Data science and the creek

9/10/2017 | SAMANTHA FOX

Data science and the creek
Samantha Fox

Samantha Fox | Senior Product and Data Analyst | Bio

My path to data science started in a Carolina creek, and ended up in the world of Western water.

One of my earliest memories is playing in the shallow creek behind our house when I was about 8 or so. I contemplated the way water bumped over the rocks, the dips and eddies it took, how the flow slowed down along the edges, and the irregular way it splashed, and thought, If I knew everything about this stream, how fast and how much water, the arrangement of every rock, where it hit sand or finer mud – could I predict exactly how this water would flow? For some reason I kept coming back to this thought over the years. I wondered exactly how much we could know with certainty, and how much of it I could figure out.
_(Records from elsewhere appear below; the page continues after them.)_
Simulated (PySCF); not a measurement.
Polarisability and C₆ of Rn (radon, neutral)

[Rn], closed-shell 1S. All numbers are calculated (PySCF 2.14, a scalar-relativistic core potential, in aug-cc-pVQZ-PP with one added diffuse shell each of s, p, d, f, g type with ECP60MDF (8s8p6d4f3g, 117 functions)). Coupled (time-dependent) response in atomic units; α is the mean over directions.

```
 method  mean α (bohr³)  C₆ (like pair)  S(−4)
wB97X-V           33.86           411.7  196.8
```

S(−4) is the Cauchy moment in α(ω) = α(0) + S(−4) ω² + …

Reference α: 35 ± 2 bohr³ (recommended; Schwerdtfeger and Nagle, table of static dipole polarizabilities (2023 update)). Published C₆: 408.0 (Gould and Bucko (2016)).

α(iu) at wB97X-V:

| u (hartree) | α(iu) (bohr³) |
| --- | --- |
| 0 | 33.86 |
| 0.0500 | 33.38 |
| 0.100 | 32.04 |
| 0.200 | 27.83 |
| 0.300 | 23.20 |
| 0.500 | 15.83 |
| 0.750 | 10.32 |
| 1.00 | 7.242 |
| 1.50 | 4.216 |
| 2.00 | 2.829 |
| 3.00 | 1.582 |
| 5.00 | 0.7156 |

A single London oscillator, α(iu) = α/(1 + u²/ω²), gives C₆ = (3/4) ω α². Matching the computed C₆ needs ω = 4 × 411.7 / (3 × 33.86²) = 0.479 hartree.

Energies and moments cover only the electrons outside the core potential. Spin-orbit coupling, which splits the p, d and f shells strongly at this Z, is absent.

Years later, thanks to that formative thought, I had a degree in engineering physics. But by graduation, I had already become attached to the database work I did while working my way through school. To me, data management and analytics are kind of like getting paid to do puzzles every day. So for the next 15 years or so I worked as an analyst and database professional. I learned how to organize, clean, store, retrieve, report, and visualize data. I learned how to optimize for speed and scale. I learned about modeling and forecasting data, and how to draw stories out of it. All of it mirrored that thought at the creek, and led me to think the answer to my question was yes.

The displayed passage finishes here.